COLUMBIA, S.C. -- May 15, 2020 -- Scientists at the University of South Carolina and Columbia University have developed a faster way to design and make gas-filtering membranes that could cut greenhouse gas emissions and reduce pollution.
Their new method, published today in Science Advances, mixes machine learning with synthetic chemistry to design and develop new gas-separation membranes more quickly. Recent experiments applying this approach resulted in new materials that separate gases better than any other known filtering membranes.
The discovery could revolutionize the way new materials are designed and created, Brian Benicewicz, the University of South Carolina SmartState chemistry professor, said.
"It removes the guesswork and the old trial-and-error work, which is very ineffective," Benicewicz said. "You don't have to make hundreds of different materials and test them. Now you're letting the machine learn. It can narrow your search."
Plastic films or membranes are often used to filter gases. Benicewicz explained that these membranes suffer from a tradeoff between selectivity and permeability ? a material that lets one gas through is unlikely to stop a molecule of another gas. "We're talking about some really small molecules," Benicewicz said. "The size difference is almost imperceptible. If you want a lot of permeability, you're not going to get a lot of selectivity."
Benicewicz and his collaborators at Columbia University wanted to see if big data could design a more effective membrane.

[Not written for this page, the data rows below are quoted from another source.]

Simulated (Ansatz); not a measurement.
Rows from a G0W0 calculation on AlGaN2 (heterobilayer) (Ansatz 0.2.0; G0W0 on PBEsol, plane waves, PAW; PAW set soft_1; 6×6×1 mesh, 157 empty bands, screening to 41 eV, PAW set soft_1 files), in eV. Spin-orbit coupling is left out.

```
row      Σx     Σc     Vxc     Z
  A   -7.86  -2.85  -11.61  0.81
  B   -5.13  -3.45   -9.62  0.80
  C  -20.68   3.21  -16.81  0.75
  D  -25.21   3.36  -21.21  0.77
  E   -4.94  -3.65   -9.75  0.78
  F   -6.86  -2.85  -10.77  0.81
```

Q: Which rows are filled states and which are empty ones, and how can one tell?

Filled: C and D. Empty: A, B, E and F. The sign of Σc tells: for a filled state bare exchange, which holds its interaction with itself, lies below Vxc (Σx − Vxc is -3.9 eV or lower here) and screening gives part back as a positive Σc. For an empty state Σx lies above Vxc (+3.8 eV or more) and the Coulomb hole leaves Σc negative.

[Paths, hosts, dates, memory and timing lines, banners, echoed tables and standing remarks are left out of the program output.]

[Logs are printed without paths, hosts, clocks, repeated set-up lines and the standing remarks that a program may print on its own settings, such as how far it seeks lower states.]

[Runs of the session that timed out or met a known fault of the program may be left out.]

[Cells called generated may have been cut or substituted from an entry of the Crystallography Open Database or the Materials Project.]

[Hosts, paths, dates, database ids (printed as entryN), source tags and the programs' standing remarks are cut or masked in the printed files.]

The team at Columbia University created a machine learning algorithm that analyzed the chemical structure and effectiveness of existing membranes used for separating carbon dioxide from methane. Once the algorithm could accurately predict the effectiveness of a given membrane, they turned the question around: What chemical structure would make the ideal gas separation membrane?
Sanat K. Kumar, the Bykhovsky Professor of Chemical Engineering at Columbia, compared it to Netflix's method for recommending movies. By examining what a viewer has watched and liked before, Netflix determines features that the viewer enjoys and then finds videos to recommend. His algorithm analyzed the chemical structures of existing membranes and determined which structures would be more effective.
The computer produced a list of 100 hypothetical materials that might surpass current limits. Benicewicz, who leads a synthetic chemistry research group, identified two of the proposed structures that could plausibly be made. Laura Murdock, a UofSC PhD student in chemistry, made the prescribed polymers and cast them into thin films.
When the membranes were tested, their effectiveness was close to the computer's prediction and well above presumed limits.
"Their performance was very good ? much better than what had been previously made," Murdock said. "And it was pretty easy. It has the potential for commercial use."
Separating carbon dioxide and methane has an immediate application in the natural gas industry; CO2 must be removed from natural gas to prevent corrosion in pipelines. But Murdock said the method of using big data to remove the guesswork from the process leads to another question: "What other polymer materials can we apply machine learning to and create better materials for all kinds of applications?"
Benicewicz said machine learning could help scientists design new membranes for separating greenhouse gases from coal, which can help to reduce climate change.
"This work thus points to a new way of materials design," Kumar said. "Rather than test all the materials that exist for a particular application, you look for the part of a material that best serves the need that you have. When you combine the very best materials then you have a shot at designing a better material."
About the Study
The study is titled: "Designing exceptional gas-separation polymer membranes using machine learning."
The authors are: J. Wesley Barnett, Connor R. Bilchak, Yiwen Wang and Sanat K. Kumar from the Columbia University Department of Chemical Engineering; Brian C. Benicewicz and Laura A. Murdock from the University of South Carolina Department of Chemistry and Biochemistry; and Tristan Bereau from the Max Planck Institute for Polymer Research.
The study was supported by the National Science Foundation Graduate Research Fellowship Program (grant DGE-16-44869 to C.R.B.), the Designing Materials to Revolutionize and Engineer our Future Program (grant 1629502 to C.R.B., J.W.B., and S.K.K. and grant 1629052 to B.C.B. and L.A.M.), and the Emmy Noether Program of the Deutsche Forschungsgemeinschaft (to T.B.). S.K.K., J.W.B., and C.R.B. acknowledge that the majority of the work was funded by NSF through DMREF grant CTS-1629502. This project was started under a previous NSF grant (DMR150730), which was continued as grant DMR-1929655.
The authors declare no financial or other conflicts of interest.